Monday, July 15, 2013

Market/Economic Analysis: US

Let's start with a review of last week's news.

The Good

Producer prices came in at .8%: The Producer Price Index for finished goods increased 0.8 percent in June, seasonally adjusted, the U.S. Bureau of Labor Statistics reported today. Prices for finished goods rose 0.5 percent in May and fell 0.7 percent in April. At the earlier stages of processing, prices received by manufacturers of intermediate goods advanced 0.5 percent in June, and the crude goods index was unchanged. On an unadjusted basis, prices for finished goods moved up 2.5 percent for the 12 months ended June 2013, the largest 12-month rise since a 2.8-percent increase in March 2012.

Frankly, we needed this bump in the M/M numbers.  Consider this chart of the year over year percentage change in PPI:


The year over year rate was declining and getting uncomfortably close to 0%.


The Neutral

The National Federation of Independent Business reported that the optimism index dropped.  Small-business optimism remained in tepid territory in June, as NFIB’s monthly economic Index dropped just under a point (0.9) and landed at 93.5, effectively ending any hope of a revival in confidence among job creators. Six of the ten Index components fell, two rose and two were unchanged. While job creation plans increased slightly in June, expectations for improved business conditions remained negative. The Index—which was 12 points higher in June than at its lowest reading during the Great Recession but 7 points below the pre-2008 average and 14 points below the peak for the expansion—has been teetering between modest increases and declines for months.

Here's a chart of the data:

  
Notice this number has been in a depressed state for the entire duration of this recovery for two primary reasons.  First, is depressed demand and the second is the implementation of the ACA, for which we're now just getting initial guidance.

Import prices dropped for the fourth straight month: Prices for U.S. imports decreased 0.2 percent in June, the U.S. Bureau of Labor Statistics reported today, following a 0.7 percent decline in May. In June, a drop in nonfuel prices more than offset increasing fuel prices. The price index for U.S. exports edged down 0.1 percent in June, after a 0.5 percent decrease the previous month.

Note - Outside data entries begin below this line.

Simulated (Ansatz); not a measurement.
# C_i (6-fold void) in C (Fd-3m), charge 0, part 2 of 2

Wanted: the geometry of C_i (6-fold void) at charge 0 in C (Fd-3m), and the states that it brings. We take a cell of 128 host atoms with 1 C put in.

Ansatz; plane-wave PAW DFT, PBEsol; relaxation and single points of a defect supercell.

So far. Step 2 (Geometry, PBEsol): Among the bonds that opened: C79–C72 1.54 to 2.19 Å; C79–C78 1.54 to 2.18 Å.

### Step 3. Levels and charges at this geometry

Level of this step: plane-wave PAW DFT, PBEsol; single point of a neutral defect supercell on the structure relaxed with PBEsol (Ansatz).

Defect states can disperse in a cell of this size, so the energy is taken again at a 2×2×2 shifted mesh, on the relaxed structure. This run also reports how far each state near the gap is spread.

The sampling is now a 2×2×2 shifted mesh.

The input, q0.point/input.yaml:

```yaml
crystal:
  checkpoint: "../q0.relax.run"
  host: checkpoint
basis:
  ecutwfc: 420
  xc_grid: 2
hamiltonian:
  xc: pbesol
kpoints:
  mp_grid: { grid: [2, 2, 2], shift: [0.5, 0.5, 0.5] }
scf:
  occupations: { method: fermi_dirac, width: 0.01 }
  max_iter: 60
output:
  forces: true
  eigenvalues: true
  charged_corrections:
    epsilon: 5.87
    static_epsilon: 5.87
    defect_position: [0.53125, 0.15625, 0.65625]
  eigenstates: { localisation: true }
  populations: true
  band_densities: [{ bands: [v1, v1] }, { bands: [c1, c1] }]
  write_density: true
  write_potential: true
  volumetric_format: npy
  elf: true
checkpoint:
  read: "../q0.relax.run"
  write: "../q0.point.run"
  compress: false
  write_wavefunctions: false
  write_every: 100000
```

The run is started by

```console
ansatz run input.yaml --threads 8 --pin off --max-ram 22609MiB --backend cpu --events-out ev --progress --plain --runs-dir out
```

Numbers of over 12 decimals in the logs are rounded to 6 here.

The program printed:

The reason I'm now putting this in the neutral column is I think the possibility of deflation is starting to become more real and this print -- and the four months of decreases -- is a nit unnerving. 


The Bad

none

Conclusion: last week's data picture was light, so it's difficult to get a meaningful read from the data.

Let's turn to the markets:




On the daily chart (bottom chart) I've highlighted the last two week's price action which is better shown in the 30 minute chart (top chart).  Notice that we've had strong inter-day movements, but weak price action during the trading session.  Part of this can be explained by the "summer doldrums" -- weak trading as traders take their summer vacations.  However, it's also occurring as the market is approaching previously attained highs,  Ideally, we'd like to see stronger bars on higher volume print at this time, as this would indicate there is a fair amount of momentum and excitement about the rally.



The belly of the treasury curve (3-7 years, IEIs top chart; 7-10 years; IEFs, bottom chart) rebounded last week.  The primary reasons was higher yields attracted central bank buying, as noted by Marketwatch:

The 3-year note now yields more than twice as much as its 2013 closing low of 0.295%, hit May 2. On Tuesday, the notes sold at a yield of 0.719%, the highest sale price since June 2011.

Buyers offered to buy 3.35 times as much debt as was for sale, more than the 2.95 cover recorded last month but below the 2.50 average during the last year.

Indirect bidders, which can include foreign central banks, took down 35.6%, well above the recent average of 26.8% during the previous year. Recent auctions of other maturities have seen similarly strong indirect bids. Direct bidders, which can include domestic money managers, bought 13.0%, below the average of 18.1%. 

 
The dollar chart shows that we're still in a fairly price range at the low end of prices for the last few years.  Until we see a move below ~21.5 or above ~23, there isn't much to report.